Message From The Chief – April 2016

Back in the mid 1800s, Indianola, Texas was a flourishing metropolitan area on the edge of the alluring Matagorda Bay. The developing commercial center was well on its way to becoming a port rival to Galveston and New Orleans. But, after the one-two punch from a couple of powerful hurricanes, anyone who was left packed up and—in some cases, house and all—moved inland.

Remains

Just about all that remains of Indianola, Texas

Those enterprising Europeans who had opened up shop in Indianola perhaps were not aware of or just ignored the potential fury the Gulf of Mexico can bring to bear. Perhaps they had no choice but to stay.

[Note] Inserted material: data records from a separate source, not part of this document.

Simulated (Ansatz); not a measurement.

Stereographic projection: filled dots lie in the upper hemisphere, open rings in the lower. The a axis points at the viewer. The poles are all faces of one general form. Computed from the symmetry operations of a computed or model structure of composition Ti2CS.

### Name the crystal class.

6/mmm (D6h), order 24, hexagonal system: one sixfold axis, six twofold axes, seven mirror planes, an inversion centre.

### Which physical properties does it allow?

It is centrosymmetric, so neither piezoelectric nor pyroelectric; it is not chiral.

Like Indianola, most of Texas is blue skies and vast horizons. But, as long as people have lived anywhere in Texas, they have lived in areas that, at times, can be dangerous, destructive and deadly. Many may not have had the choice to move or were too stubborn to give up on their homes, so they stayed. And now, even though they may be aware of what the weather can be like here, people are moving here in droves.

Texas Chart

Today, large communities are rapidly expanding in many regions around Texas that have up to now been wild or rural. Urban sprawl is creating major cities out of former farm and ranch towns. The effects of a wildfire, a flood, a storm surge or a tornado is now compounded by rapidly growing, dense population and commerce centers. In 1970, when the population of Hays County, for example, was around 28,000, a flash flood certainly had the potential to be a serious event. Last year, two flash floods affected the lives of almost 200,000 people. And, although Hays County is one of the fastest growing in Texas, it is nowhere near the largest. The once sleepy, little Collin County is projected to have a population of around 1.4 million people by 2020.

It was one thing to pack up the remnants of Indianola and run to higher ground. It is unthinkable, of course, to consider permanently moving entire coastal communities that exist in Texas. As long as we’re going to be here, we will have to get better at predicting and understanding severe weather; better at designing and building our homes, our schools and our work places; better at planning our disaster preparedness and our response; and better at educating the Texans, with and without drawls, who are determined to live here.